ASEAN KEY DESTINATIONS
Developers struggle to meet sales targets on sluggish economy
Property developers faced constrained business during the first half of the year, with marketing sales lagging behind target on the back of domestic economic slowdown and regulatory uncertainties.
Ciputra Development, part of major property developer Ciputra Group, booked only Rp 4.3 trillion (US$322.04 million) in sales during the first half of 2014, 40 percent of its full-year target of Rp 10.96 trillion. The figure represents a 28 percent increase from the same period last year.
“Most of our [first-half] sales came from apartment sales in Jakarta and office sales in Surabaya,” Ciputra corporate secretary Tulus Santoso told The Jakarta Post over the phone.

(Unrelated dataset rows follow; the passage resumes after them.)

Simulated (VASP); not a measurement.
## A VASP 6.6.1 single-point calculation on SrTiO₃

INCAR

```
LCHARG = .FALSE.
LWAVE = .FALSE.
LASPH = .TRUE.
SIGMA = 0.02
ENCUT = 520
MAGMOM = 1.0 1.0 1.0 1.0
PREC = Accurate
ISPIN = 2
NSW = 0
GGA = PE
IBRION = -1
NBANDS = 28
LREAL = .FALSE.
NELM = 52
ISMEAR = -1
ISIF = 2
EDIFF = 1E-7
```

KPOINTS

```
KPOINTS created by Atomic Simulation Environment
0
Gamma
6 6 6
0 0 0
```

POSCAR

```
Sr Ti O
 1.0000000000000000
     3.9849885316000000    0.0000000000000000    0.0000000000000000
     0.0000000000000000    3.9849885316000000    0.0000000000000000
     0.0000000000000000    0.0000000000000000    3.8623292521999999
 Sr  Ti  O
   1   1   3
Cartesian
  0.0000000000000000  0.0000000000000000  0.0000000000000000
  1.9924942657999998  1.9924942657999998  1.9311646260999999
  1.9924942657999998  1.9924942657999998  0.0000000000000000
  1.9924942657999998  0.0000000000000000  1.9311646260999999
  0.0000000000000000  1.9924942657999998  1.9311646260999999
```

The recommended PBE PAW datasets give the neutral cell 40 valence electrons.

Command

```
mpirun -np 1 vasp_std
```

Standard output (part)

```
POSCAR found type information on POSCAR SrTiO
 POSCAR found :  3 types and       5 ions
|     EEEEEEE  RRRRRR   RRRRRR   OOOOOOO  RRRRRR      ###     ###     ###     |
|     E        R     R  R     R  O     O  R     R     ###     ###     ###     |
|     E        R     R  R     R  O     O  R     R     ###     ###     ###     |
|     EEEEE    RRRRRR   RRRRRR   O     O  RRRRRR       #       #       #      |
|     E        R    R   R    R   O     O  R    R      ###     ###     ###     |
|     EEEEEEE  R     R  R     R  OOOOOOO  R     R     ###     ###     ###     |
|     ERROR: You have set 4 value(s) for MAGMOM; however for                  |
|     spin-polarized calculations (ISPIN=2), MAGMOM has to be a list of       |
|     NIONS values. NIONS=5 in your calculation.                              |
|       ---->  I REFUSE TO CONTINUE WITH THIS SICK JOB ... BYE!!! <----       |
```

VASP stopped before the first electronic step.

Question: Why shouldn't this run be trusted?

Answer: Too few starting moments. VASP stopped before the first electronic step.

Ciputra, along with its two listed subsidiaries Ciputra Property and Ciputra Surya, had initially aimed to launch 12 projects this year, with land already acquired. However, the launching of the projects may be postponed as a result of the volatile market and weak economy, according to Tulus.
The firm’s two subsidiaries have stated their intention to review their full-year targets, especially Ciputra Property, which saw sales constrained on poor offices sales, its revenue backbone.
Agung Podomoro Land (APL), meanwhile, said that it could not yet disclose its half-year result. However, a company official said that the figure had yet to reach half of the company’s annual target of Rp 6 to Rp 6.5 trillion.
APL investor relations head Wibisono told reporters recently that his company had no plans to revise the target for the time being, however, despite its pre-sales suffering from weak demand.
The company, which operates Central Park mall and Pullman Hotel in Jakarta, expects to see progress from its Podomoro Park residential high-rise project in East Jakarta, according to Wibisono.
The developers’ first-half marketing sales resonated with recent findings by property consultant Jones Lang Lasalle (JLL), which showed how overall property demand in Greater Jakarta had slipped amid the country’s slowing economy, the rupiah’s depreciation and competition for available supply.
Residential sales faced the deepest plunge, with sales slipping by nearly 70 percent on a quarterly basis and 16 percent year-on-year.
The drop was also triggered by uncertainties in tax regulations that had been circulating since the start of the year, according to JLL head advisor Vivin Harsanto.
The government recently lowered the threshold for properties subject to a 5 percent income tax, from Rp 10 trillion to Rp 5 trillion, and also signed in May a regulation for a 20 percent luxury tax that will be imposed on apartments that have more than 150 square meters in area, or on landed houses with more than 350 square meters.
Other companies, such as Pakuwon Jati and Summarecon Agung, are ahead of others in meeting their target, having reaped more than half of their full-year marketing sales as of June.
“Pakuwon managed to outperform other players thanks to its high recurring-income contribution, which accounts for half of the company’s sales,” Thendra Crisnanda from BNI Securities said in a report.
Pakuwon has a fixed income to counter slowdown from leasing that helped it perform better than other property developers, having pocketed Rp 2 trillion as of June,more than 58 percent of its Rp 3.4 trillion marketing sales target for the full year.